(DEPRECATED) Apache Flink User Mailing List archive.

SVM classification problem.

Classic

List

Threaded

2 messages Options

Kürşat Kurt

SVM classification problem.

Hi;

I am trying to train and predict with the same set. I expect that accuracy shuld be %100, am i wrong?

If i try to predict with the same set; it is failing, also it classifies like “-1” which is not in the training set.

What is wrong with this code?

Code:

def main(args: Array[String]): Unit = {

val env = ExecutionEnvironment.getExecutionEnvironment

val training = Seq(

new LabeledVector(1.0, new SparseVector(10, Array(0, 2, 3), Array(1.0, 1.0, 1.0))),

new LabeledVector(1.0, new SparseVector(10, Array(0, 1, 5, 9), Array(1.0, 1.0, 1.0, 1.0))),

new LabeledVector(0.0, new SparseVector(10, Array(0, 2), Array(0.0, 1.0))),

new LabeledVector(0.0, new SparseVector(10, Array(0), Array(0.0))),

new LabeledVector(0.0, new SparseVector(10, Array(0, 2), Array(0.0, 1.0))),

new LabeledVector(0.0, new SparseVector(10, Array(0), Array(0.0))))

val trainingDS = env.fromCollection(training)

val testingDS = env.fromCollection(training)

val svm = new SVM().setBlocks(env.getParallelism)

svm.fit(trainingDS)

val predictions = svm.evaluate(testingDS.map(x => (x.vector, x.label)))

predictions.print()

}

Output:

(1.0,1.0)

(0.0,1.0)

(0.0,-1.0)

(0.0,1.0)

(0.0,-1.0)

Simone Robutti

Re: SVM classification problem.

No, you don't get 100% accurracy in this case. You don't even want that, it would be a severe case of overfitting. You would have that only in the case that your dataset is linearly separable or separable with a finely tuned kernel, but in that case SVM would be an overkill and more traditional methodologies would suffice.

Flink SVM's implementation for binary classification returns "-1" as default label for the "negative" class. It's a rather raw implementation so it's better to use it exclusively if you have a clear idea of the underlying process, otherwise you could have problems if you treat it as a black box like you would do with more mature ML libraries.
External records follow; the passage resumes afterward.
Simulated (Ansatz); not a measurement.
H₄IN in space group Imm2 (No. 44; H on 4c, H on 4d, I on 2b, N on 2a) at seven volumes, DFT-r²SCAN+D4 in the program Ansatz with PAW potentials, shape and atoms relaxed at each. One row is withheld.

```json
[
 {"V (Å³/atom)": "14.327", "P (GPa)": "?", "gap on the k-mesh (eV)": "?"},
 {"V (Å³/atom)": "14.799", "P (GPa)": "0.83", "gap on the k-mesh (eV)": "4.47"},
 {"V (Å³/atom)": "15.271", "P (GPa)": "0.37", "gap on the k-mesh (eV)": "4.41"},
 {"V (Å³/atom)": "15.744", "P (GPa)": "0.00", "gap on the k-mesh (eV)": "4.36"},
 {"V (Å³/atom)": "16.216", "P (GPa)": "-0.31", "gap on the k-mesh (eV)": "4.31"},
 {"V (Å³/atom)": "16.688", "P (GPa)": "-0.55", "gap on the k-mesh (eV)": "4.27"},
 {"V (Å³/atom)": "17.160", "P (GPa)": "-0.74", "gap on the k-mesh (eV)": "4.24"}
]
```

2016-09-30 22:52 GMT+02:00 Kürşat Kurt <[hidden email]>:

Hi;

I am trying to train and predict with the same set. I expect that accuracy shuld be %100, am i wrong?
If i try to predict with the same set; it is failing, also it classifies like “-1” which is not in the training set.
What is wrong with this code?

Code:
def main(args: Array[String]): Unit = {
    val env = ExecutionEnvironment.getExecutionEnvironment
    val training = Seq(
      new LabeledVector(1.0, new SparseVector(10, Array(0, 2, 3), Array(1.0, 1.0, 1.0))),
      new LabeledVector(1.0, new SparseVector(10, Array(0, 1, 5, 9), Array(1.0, 1.0, 1.0, 1.0))),
      new LabeledVector(0.0, new SparseVector(10, Array(0, 2), Array(0.0, 1.0))),
      new LabeledVector(0.0, new SparseVector(10, Array(0), Array(0.0))),
      new LabeledVector(0.0, new SparseVector(10, Array(0, 2), Array(0.0, 1.0))),
      new LabeledVector(0.0, new SparseVector(10, Array(0), Array(0.0))))

    val trainingDS = env.fromCollection(training)
    val testingDS = env.fromCollection(training)
    val svm = new SVM().setBlocks(env.getParallelism)
    svm.fit(trainingDS)
    val predictions = svm.evaluate(testingDS.map(x => (x.vector, x.label)))
    predictions.print()

  }

Output:
(1.0,1.0)
(1.0,1.0)
(0.0,1.0)
(0.0,-1.0)
(0.0,1.0)
(0.0,-1.0)